You are here

Justice News

Department of Justice
U.S. Attorney’s Office
Eastern District of California

FOR IMMEDIATE RELEASE
Thursday, January 29, 2015

Stockton Residents Indicted In Phony Tax Return Scheme

FRESNO, Calif. — Two Stockton residents were indicted today for a conspiracy to fraudulently obtain tax refunds, United States Attorney Benjamin B. Wagner announced.

Vivian Marie Williams, 49, was charged with 44 counts of conspiracy, false claims to a government agency, identity theft, and aiding and assisting in the preparation of false and fraudulent tax returns. Darrell Lemont Morris, 43, was charged with one count of conspiracy.

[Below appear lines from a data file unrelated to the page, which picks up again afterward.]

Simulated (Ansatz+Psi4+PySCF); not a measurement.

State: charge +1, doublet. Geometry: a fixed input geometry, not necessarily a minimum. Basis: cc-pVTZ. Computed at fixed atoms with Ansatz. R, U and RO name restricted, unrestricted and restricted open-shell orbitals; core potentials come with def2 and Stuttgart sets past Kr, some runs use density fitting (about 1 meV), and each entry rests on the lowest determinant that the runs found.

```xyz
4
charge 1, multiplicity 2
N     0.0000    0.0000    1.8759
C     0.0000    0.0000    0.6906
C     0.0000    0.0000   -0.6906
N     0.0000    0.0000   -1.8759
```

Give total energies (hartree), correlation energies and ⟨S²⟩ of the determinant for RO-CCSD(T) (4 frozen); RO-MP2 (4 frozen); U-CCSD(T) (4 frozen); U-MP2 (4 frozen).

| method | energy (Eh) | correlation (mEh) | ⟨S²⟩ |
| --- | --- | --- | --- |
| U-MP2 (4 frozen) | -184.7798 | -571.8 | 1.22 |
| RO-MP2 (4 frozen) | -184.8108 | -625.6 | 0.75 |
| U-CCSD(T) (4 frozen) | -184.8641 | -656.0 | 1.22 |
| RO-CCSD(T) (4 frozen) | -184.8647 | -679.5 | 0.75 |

According to the indictment, Williams was a tax preparer who operated out of her home using the business name Williams Financial Service. Between January 2010 and March 2011, Williams allegedly submitted tax returns for both legitimate clients and in the names of victims of identity theft. The tax returns for legitimate clients reported inflated business and wage income, which allowed the taxpayers to claim a higher tax refund as a result of the Earned Income Tax Credit and the Child Tax Credit. The tax returns for victims of identity theft were allegedly submitted without the knowledge of the taxpayers, and allowed Williams to collect tax refunds on their behalf. The indictment alleges that Morris conspired with Williams in the scheme to file tax returns on behalf of victims of identity theft, allowed Williams to use his bank accounts for the deposit of tax refunds, and then shared in the proceeds with Williams.

This case is the product of an investigation by the Internal Revenue Service, Criminal Investigation. Assistant United States Attorney Mark J. McKeon is prosecuting the case.

If convicted, Williams faces a maximum statutory penalty of five years in prison and a $250,000 fine for each count of filing a false claim; 15 years in prison and a $250,000 fine for each count of identity theft; and three years in prison and a $250,000 fine for each count of aiding in the preparation of false tax returns. Williams and Morris each face a maximum statutory penalty of 15 years in prison and a $250,000 fine for conspiracy. Any sentence, however, would be determined at the discretion of the court after consideration of any applicable statutory factors and the Federal Sentencing Guidelines, which take into account a number of variables. The charges are only allegations; the defendant is presumed innocent until and unless proven guilty beyond a reasonable doubt.